Problem set 2

Due by 11:59 PM on Monday, April 14, 2025

Instructions

Please use an RMarkdown file to complete this assignment. Make sure you reserve code chunks for code and write out any interpretations or explanations outside of code chunks. Submit the knitted PDF file containing your code and written answers on Canvas.

Questions

From the Howell1 dataset, consider only people younger than 13 years old. Estimate the causal association between age and weight. Assume that age influences weight through two paths. First, age influences height, and height influences weight. Second, age directly influences weight through age-related changes in muscle growth and body proportions.

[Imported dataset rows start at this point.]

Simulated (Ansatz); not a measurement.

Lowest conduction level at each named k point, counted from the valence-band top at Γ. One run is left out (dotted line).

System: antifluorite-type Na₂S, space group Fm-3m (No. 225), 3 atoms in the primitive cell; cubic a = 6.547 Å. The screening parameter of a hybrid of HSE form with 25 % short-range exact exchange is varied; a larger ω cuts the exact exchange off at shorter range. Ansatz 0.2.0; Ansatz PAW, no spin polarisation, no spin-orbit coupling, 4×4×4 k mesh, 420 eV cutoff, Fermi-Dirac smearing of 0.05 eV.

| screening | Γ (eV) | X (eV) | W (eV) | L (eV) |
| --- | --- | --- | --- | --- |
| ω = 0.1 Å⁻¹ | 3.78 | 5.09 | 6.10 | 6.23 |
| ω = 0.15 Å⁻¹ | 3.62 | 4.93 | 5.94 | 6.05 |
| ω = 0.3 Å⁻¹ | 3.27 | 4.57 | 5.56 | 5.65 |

  1. Write a generative simulation that takes age as an input and simulates height and weight.
Click to see the answer
# Define the simulation function
simulate_growth <- function(age) {
  n = length(age)
  # Simulate height (in feet)
  height <- rnorm(n, 
                 mean = 1.5 + .3*age + 0.005*age^2,  # Quadratic growth pattern
                 sd = .3)                           # Random variation
  
  # Simulate weight (in lb)
  weight <- rnorm(n,
                 mean = 6.5 + 5*age + 0.25*height, # Linear relationship with age and height
                 sd = 4)                           # Random variation
  
  data.frame(age=age, height=height, weight=weight)
}

# Generate data for ages 0-12
ages <- runif(100, 0, 12)
sim_data = simulate_growth(ages)

# Plot the simulated relationships
par(mfrow=c(2,1))
plot(sim_data$age, sim_data$height, 
     xlab="Age (years)", ylab="Height (feet)",
     main="Age vs Height")
plot(sim_data$age, sim_data$weight,
     xlab="Age (years)", ylab="Weight (lb)",
     main="Age vs Weight")

This simulation:

  1. Takes age as input and generates both height and weight
  2. Uses a quadratic function for height to capture the non-linear growth pattern
  3. Uses a linear function for weight that depends on both age and height
  4. Includes random variation (noise) in both height and weight
  5. The plots show the expected relationships: both height and weight increase with age
  1. Write out a mathematical model to estimate the linear relationship between age and weight. (Just age, not height!)
Click to see the answer

There are many priors that could be appropriate here. Don’t worry if yours looks different from mine. Here’s just one example:

WiNormal(μi,σ)μi=α+(βAAi)αNormal(7,1.5)βANormal(0,1)σExponential(1)

Where:

  • Wi is the weight of individual i
  • Ai is the age of individual i
  • α is the intercept
  • βA is the effect of age on weight
  • σ is the standard deviation of the weight distribution

This model:

  1. Assumes weight is normally distributed around a mean μ
  2. The mean μ is a linear function of age
  3. Uses weakly informative priors for all parameters
  4. The exponential prior on σ ensures it’s positive
  1. Fit this model using brms. Create two plots: one of regression lines implied by your prior and one of the regression lines implied by the posterior.
Click to see the answer
# Load required packages
library(brms)
library(tidyverse)
library(cowplot)
library(patchwork)
data("Howell1", package="rethinking")

# Filter for children under 13
d <- Howell1[Howell1$age < 13,]

# Define the model
mp <- brm(
  weight ~ age,
  data = d,
  prior = c(
    prior(normal(7, 1.5), class = Intercept),
    prior(normal(0, 1), class = b),
    prior(exponential(1), class = sigma)
  ),
  sample_prior = "only"  # First get prior samples
)

# Get prior samples
prior_samples <- as_draws_df(mp)


# Now fit the model with the data
m <- brm(
  weight ~ age,
  data = d,
  prior = c(
    prior(normal(7, 1.5), class = Intercept),
    prior(normal(0, 1), class = b),
    prior(exponential(1), class = sigma)
  )
)

# Get posterior samples
post_samples <- as_draws_df(m)

p1 <- ggplot(d, aes(x=age, y=weight)) + 
  geom_blank() +
  geom_abline(aes(intercept=b_Intercept, slope=b_age),
              data=prior_samples[1:50, ],
              alpha=.2) +
  labs(title="Lines from prior")
p2 <- ggplot(d, aes(x=age, y=weight)) + 
  geom_point() +
  geom_abline(aes(intercept=b_Intercept, slope=b_age),
              data=post_samples[1:50, ],
              alpha=.2)+
  labs(title="Lines from posterior")
(p1 | p2)

The plots show:

  1. Prior regression lines: These show our uncertainty before seeing the data. The lines are widely spread, reflecting our weak priors.
  2. Posterior regression lines: These show our uncertainty after seeing the data. The lines are much more concentrated, showing that the data has informed our estimates.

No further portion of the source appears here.